Returns true on success.
-B<Note that this function does not handle arbitrary encodings.>
-Therefore Encode is recommended for the general purposes; see also
-L<Encode>.
+B<Note that this function does not handle arbitrary encodings>;
+use L<Encode> instead.
=item * C<utf8::encode($string)>
+(Since Perl v5.8.0)
Converts in-place the character sequence to the corresponding octet
-sequence in I<UTF-X>. That is, every (possibly wide) character gets
+sequence in UTF-8. That is, every (possibly wide) character gets
replaced with a sequence of one or more characters that represent the
-individual I<UTF-X> bytes of the character. The UTF8 flag is turned off.
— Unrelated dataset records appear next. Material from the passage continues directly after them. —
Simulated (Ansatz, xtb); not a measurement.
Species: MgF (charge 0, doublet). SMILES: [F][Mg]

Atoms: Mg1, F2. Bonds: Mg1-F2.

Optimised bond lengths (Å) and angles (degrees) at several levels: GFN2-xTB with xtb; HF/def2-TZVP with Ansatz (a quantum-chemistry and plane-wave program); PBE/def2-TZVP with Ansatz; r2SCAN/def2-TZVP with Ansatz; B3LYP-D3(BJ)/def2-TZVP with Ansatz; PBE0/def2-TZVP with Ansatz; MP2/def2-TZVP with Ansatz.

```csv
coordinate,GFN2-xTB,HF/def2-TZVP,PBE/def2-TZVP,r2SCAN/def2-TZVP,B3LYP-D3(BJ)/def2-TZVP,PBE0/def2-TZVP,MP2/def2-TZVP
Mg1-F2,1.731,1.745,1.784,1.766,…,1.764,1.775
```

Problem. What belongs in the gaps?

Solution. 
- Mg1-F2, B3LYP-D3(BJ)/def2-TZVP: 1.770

+individual UTF-8 bytes of the character. The UTF8 flag is turned off.
Returns nothing.
my $a = "\x{100}"; # $a contains one character, with ord 0x100
utf8::encode($a); # $a contains two characters, with ords (on
- # ASCII platforms) 0xc4 and 0x80
+ # ASCII platforms) 0xc4 and 0x80. On EBCDIC
+ # 1047, this would instead be 0x8C and 0x41.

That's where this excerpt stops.